Right to counsel
A federal court and several Connecticut state courts have found a right to counsel for indigent defendants in civil contempt proceedings where the defendant may be incarcerated, at least where the proceeding is state-initiated.
In Lake v. Speziale, a federal district court held that where a defendant faces potential incarceration in a Connecticut civil contempt proceeding to enforce child support orders existing for the benefit of the state, the defendant must be notified of his or her right to counsel and, if the person is indigent, of their right to court appointed counsel. 580 F. Supp. 1318 (D. Conn. 1984).
Then, in Dube v. Lopes, the Fairfield Judicial District Superior Court extended this Fourteenth Amendment right to counsel to contempt proceedings initiated by a private individual. 481 A.2d 1293, 1294 (Conn. Super. Ct. 1984). In Dube, two noncustodial parents filed writs of habeas corpus, claiming their imprisonment for failing to pay child support was unconstitutional because they were not advised of their right to appointed counsel. Because the State initiated plaintiff Dube’s contempt proceedings, the court held his case was clearly controlled by Lake; however, the second plaintiff’s proceedings were initiated by his ex-wife. But because incarceration could result from either proceeding, the court determined:
There is no logical reason why Lake should not apply to contempt proceedings initiated by a private person. The result is the same and that is incarceration for failure to comply with a court order of support. Surely, the requisite state action which is necessary to trigger the due process clauses is present when a person is deprived of his physical liberty by the court.
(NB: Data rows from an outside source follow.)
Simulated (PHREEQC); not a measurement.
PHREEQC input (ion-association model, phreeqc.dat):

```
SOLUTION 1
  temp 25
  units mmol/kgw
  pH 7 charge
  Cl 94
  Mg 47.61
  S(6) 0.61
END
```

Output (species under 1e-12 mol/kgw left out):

Dube, 481 A.2d at 1294. Citing to Lassiter v. Dep’t of Social Services, 452 U.S. 18 (1981), the Dube court added, “It is crystal clear that a person may not be incarcerated by the state without first being advised of his constitutional right to counsel, and, if indigent, without having counsel appointed to represent him, whether the contempt proceedings are initiated by a private person or the state.” Id.
Furthermore, the court noted that contempt proceedings for failure to pay child support also include issues of whether the individual is currently capable of furnishing payment and whether the individual is deliberately indifferent to the order for payment. Id. at 1295. Because the hearing requires several determinations, and because counsel helps the court make accurate findings, “counsel is indispensable.” Id. The court expressly rested its holdings on both federal and state constitutional grounds, potentially insulating its effect from Turner v. Rogers, 564 U.S. 431 (2011). Because the case focused on incarceration and the complexity of determining whether one can pay, this case would likely apply to all contempt orders for failure to pay a fine, fee, or other court ordered payment. (For more on this subject, see Incarceration for Fees/Fines.)
Finally, in Emerick v. Emerick, an appellate court cited to various federal appellate cases in addition to Lake v. Speziale to hold that “[t]he due process clause of the fourteenth amendment to the United States constitution guarantees the right to appointed counsel to any indigent civil contemnor who might be incarcerated,” reasoning, “[t]his right to counsel is merely a logical extension of the right to counsel in criminal cases in which an accused is incarcerated.” 613 A.2d 1351, 1353 (Conn. App. Ct. 1992). The Emerick court also held that “[t]he trial court has an obligation to inform the potential contemnor of his right to appointed counsel to ensure that any waiver of the right to counsel is intelligent and competent.” Id. It reached this holding under both the Due Process Clause of the Fourteenth Amendment (citing Argersinger v. Hamlin, 407 U.S. 25 [1972] and Lassiter) and Conn. R. Super. Ct. Fam. § 25-63 (formerly, found at Section 484A of the Practice Book).
Subsequent to these cases, the U.S. Supreme Court held in Turner v. Rogers, that there is no categorical Fourteenth Amendment right to counsel in civil contempt proceedings where the opponent is neither the state nor represented by counsel. 564 U.S. 431 (2011). It did hold that an “unusually complex” case might require counsel and left for another day the question of whether cases involving the state or a represented party would require counsel. The holdings of Lake, Dube, and Emerick relating to state-initiated proceedings is likely intact, as that was not addressed by Turner, but the portion of Dube finding a right to counsel even in privately-initiated contempt proceedings may no longer be good law, at least in cases where the private party is not represented by counsel.